This is the first in a series of posts I’m calling “The Idea Maze,” where I’ll share about my Farcaster journey thus far. I hope you enjoy it!
If you've been around Farcaster for >18 months, you're likely aware that I've been toying with various iterations of an idea that started as a Farcaster Investment DAO.
Coming up on 18 months later, there is nothing public to show for it.
All ideas, no execution? Perhaps... let's see.
Here's why I've taken the approach I have, and some tools I've found helpful. In later posts I'll share more about "the what" and "the how". Stay tuned.
So many great ideas are well - intentioned visions that lack the full context of what already exists, what's been tried, and what works/doesn't. I believe in following the idea maze until you reach the end - before beginning something new.
While I'm all about experimenting and shipping fast, I want to ensure that I'm experimenting on the true unknown problems to be solved in a particular domain. I don't want to pursue an idea beyond the idea stage if it doesn't actually move the ball forward for the world.
So, at the risk of public perception of "all ideas, no execution," I've continued down that maze with tremendous input and guidance from so many of you. Farcaster is special that way. It's its very own contained venture ecosystem / habitual startup studio. I'll get into this in more depth later on.
Fast feedback loops, learning, and iterating from an in-market product are great. Particularly when you've taken outside capital and need to report on progress and speed-run the process to PMF.
But some ideas take time. Growth is context dependent, and often the current context calls for intentional slowness v not building at all and waiting for the market to catch up.
When you have the luxury of self-funding with nearly unlimited runway to experiment (i.e., you have a day job), you can afford to be more targeted in the rifle shots you take in public. This happens to be my situation.
The danger here lies in over-analyzing an idea without connecting with potential customers/users/community members and not moving fast enough to stay one step ahead of the market once demand does emerge.

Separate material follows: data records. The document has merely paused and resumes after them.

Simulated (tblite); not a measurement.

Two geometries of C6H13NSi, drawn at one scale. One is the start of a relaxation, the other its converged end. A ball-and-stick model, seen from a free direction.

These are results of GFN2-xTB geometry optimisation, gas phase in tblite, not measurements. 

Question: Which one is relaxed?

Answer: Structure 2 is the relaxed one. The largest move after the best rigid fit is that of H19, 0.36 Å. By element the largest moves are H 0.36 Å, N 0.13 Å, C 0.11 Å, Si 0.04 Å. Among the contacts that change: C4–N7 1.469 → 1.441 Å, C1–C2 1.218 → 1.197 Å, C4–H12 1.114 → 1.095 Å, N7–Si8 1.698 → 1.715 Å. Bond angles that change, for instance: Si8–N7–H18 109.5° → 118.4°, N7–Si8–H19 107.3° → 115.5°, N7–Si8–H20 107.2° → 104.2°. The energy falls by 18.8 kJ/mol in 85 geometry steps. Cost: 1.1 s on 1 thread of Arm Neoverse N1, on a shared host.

However, not publicly shipping and evangelizing a product does not mean you cannot talk with potential users, obtain feedback, and iterate rapidly.
Once again, Farcaster is fantastic for this. The concentration of high-signal early adopters and the social incentive mechanisms engineered to promote net positive engagement, significantly decrease the costs of early ideation and user feedback.
"You should just ship and see what happens." This is the easiest way to wake up in 10 years, find yourself continuing to bang your head against a wall on something you don’t enjoy and the market only sort of wants, and not really know how you ended up there.
This becomes more poignant the moment you're tempted to take outside capital - whether from a fund, or the community via a token.
In theory, investors wouldn't give you capital if it's not a strong idea, right!? In reality, most pre/seed stage investors, while smart, are generalists and are taking a bet on you, as well as on the full merits of the idea itself and the market's readiness for it.
So if you're an ambitious high-performer with a track record of success, you may get that initial seed capital to test and refine an idea.
The challenge comes when you've taken that capital and the idea you were exploring, is clearly a dead end. You understandably feel pressured to continue pivoting, testing, and iterating on new product ideas until you find something that actually works, allowing you to raise another round at a higher valuation.
Now this isn't to say that early stage VCs put undue pressure on founders. Not at all.
Most (all?) founders I know put that pressure on themselves. Its what makes them great. Its a big reason they got the money in the first place.
"Isn't that the point of pre-seed / angel funding?" Well, maybe. If the point is to build something and get to an exit.
But suppose you want to build something that you want to be creating, and you're not yet convinced that the goal should be to sell in 10 years.
If you take outside capital, you must be more driven by what the market currently demands of you rather than sharing with the market your unique insight and what you find exciting about it, seeing how the market responds, and tweaking it to find something that works for both users, and for you.
This second point is lost today in builder lore.
If you don't take capital early on while you're searching for something that is life giving for you and valued by the market, and you find there's too large a gulf between what you want to spend 10+ years working on and what the market says they're interested in enough to grant you the privilege of spending 10+ years working on, you can more easily capture your learnings, close shop and wait for the next opportunity.
"I'm lost. How is this related to your Farcaster journey?" Two ways, (1) Farcaster today is a place to ideate, experiment and learn alongside others doing the same. What I've shared here are some of the reasons behind the approach I have taken to date. Hopefully it stimulates public discussion, and (2) all this relates directly to my journey to date building within the Farcaster ecosystem.
Thousands of new people join Farcaster every day. At least a handful of you are considering how to leverage the ecosystem to speed up your own go to market.
Here's my Farcaster tech stack:
WePonder.io: collect broad potential user feedback and target it based on the channel you post in. Excellent for both early concept testing and feature testing before you begin to write a single line of code.
Sure, there's no demographic data today, but there are lots of rich psycho-social data (i.e., one’s social graph, channel activity, channel followers, etc.).Bountycaster: identify and hire talent for micro-engagements (much more cost-effective than an FTE!)
Hypersub: identify potential awareness/distribution partners (i.e., TOC), and easily align incentives between early supporters.
Paragraph.xyz: share your long-form thoughts with the world, and see how the world reacts.
Channels: cultivate a minimum viable community and potential first users. They should be used to foster community around a shared interest and as a captive testing ground for potential concepts and features.
Neynar: pull and leverage social data from day -1
Group Chats: engage super-fans from day -1 for faster, direct feedback loops on your vision. If operating in a more regulated environment, use this to screen eligible participants. GCs allow you to take the growing community a level deeper
Frames / Actions: Trial and refine what amounts to a pre-MVP ‘app’, without the costs of building a full app.
Buoy: track relevant discussion topics to identify potential new users
I am positive that there are more tools that I have been using. These are simply the first that come to mind.